The Philosophy of Knowledge of William of Ockham (Guillelmus De Ockham)

The Philosophy of Knowledge of William of Ockham (Guillelmus De Ockham)

June 27, 2021 Off By Felso

William of Ockham, who lived between about 1300 and 1350, achieved an important turning point in medieval thought, since he accepted the real existence of only objects, started knowledge with experiment, and said that the objects of philosophy and theology were different from each other. William of Ockham, who also researched what kind of relations language has with thinking and existence, was therefore very interested in logic, the functioning of logic and the nature of knowledge.

William of Ockham begins his research with regard to the philosophy of epistemology by first looking at the nature of knowledge, secondly the subject of knowledge, thirdly what kind of conclusions can be drawn about them, and finally what is natural science (William: 1990, 3).

According to William of Ockham, knowledge is in the soul; knowledge is the sum of the various qualities and forms of the soul (William: 1990, 3). William of Ockham says that he is talking here only about human knowledge, showing it this way: First, knowledge is a quality as a habit (habitus), just like the act of knowledge. That is, both knowledge and the act of knowledge are qualities, therefore, knowledge is habitually a quality. For him the major premise is the admission that knowledge is habitually a quality, the minor premise that is not clear here, so William of Ockham sets out to prove the minor premise that the act of knowledge is habitually a quality: it is impossible to learn about the truth of something from contradictory statements. Besides, the soul can think of something it has never thought of before. So the soul has something it didn’t have before; this thing is either an act of thinking or something of the will type. Since the act of thinking and the will are qualities, the habit of knowledge is such a quality or a collection of such qualities. Someone who thinks this way now has something he didn’t have before. This thing might just be a habit. Therefore, habit, as a subject of the soul, is in the soul. Habit is a quality, since a quality can only be found in the soul as a subject of the soul. That is, the habit of knowledge is a quality found in the soul (William; 990.4).

Second, the term knowledge has many different meanings, and one cannot be subsumed under the other (William:1990, 4). Namely, in the first sense, knowledge is the precise understanding of something that is true. In this sense, some truths are known with confidence. For example, when we say that we know Rome is a great city even though we have never seen it, or when I say that I know that one person is my father and the other is my mother, there is no “obvious” knowing, but we take sides in such things without any doubt. ; we are told that we know them (William: 1990, 4). In the second sense, knowledge means “to know clearly”. In this case, it is not about knowing what others say, but the knower’s knowing something by his own activity. According to the example given by William of Ockhamh, what is in question is that even if no one tells him that the wall is white, that person knows by seeing the whiteness of the wall (William: 1990, 5).
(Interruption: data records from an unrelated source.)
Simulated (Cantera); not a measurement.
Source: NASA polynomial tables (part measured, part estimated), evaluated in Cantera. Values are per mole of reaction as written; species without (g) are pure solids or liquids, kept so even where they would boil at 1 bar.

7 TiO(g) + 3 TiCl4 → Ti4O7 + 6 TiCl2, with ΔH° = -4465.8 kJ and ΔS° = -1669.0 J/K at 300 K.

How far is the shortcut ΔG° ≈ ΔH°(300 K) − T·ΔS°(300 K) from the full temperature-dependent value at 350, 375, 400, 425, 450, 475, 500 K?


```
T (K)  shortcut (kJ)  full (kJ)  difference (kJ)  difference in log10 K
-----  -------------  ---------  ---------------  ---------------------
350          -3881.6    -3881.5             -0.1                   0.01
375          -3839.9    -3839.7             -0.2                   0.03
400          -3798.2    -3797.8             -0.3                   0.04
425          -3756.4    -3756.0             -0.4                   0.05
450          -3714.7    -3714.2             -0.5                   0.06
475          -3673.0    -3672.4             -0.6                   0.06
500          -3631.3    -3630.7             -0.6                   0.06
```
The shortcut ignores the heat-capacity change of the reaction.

In the third sense, knowledge is the explicit knowledge of some necessary truth. In this case, objects of knowledge are possible facts in the sense of first principles and the conclusions drawn from them. In the fourth sense, knowledge is the explicit knowledge of necessary premises and the explicit knowledge of certain necessary truths which are brought about by reasoning. According to another distinction, knowledge sometimes means knowing the result clearly and sometimes knowing the proof as a whole (William: 1990, 5).

According to another distinction, knowledge is sometimes considered numerically as a single habit; In this sense, there are not many different habits from each other. Sometimes knowledge is treated as the sum of many habits. As such, knowledge means science. In this sense, a science consists of parts, first principles, results of the whole; terms include rejecting wrongdoing. Therefore, metaphysics and natural philosophy are sciences (William: 1990, 5-6).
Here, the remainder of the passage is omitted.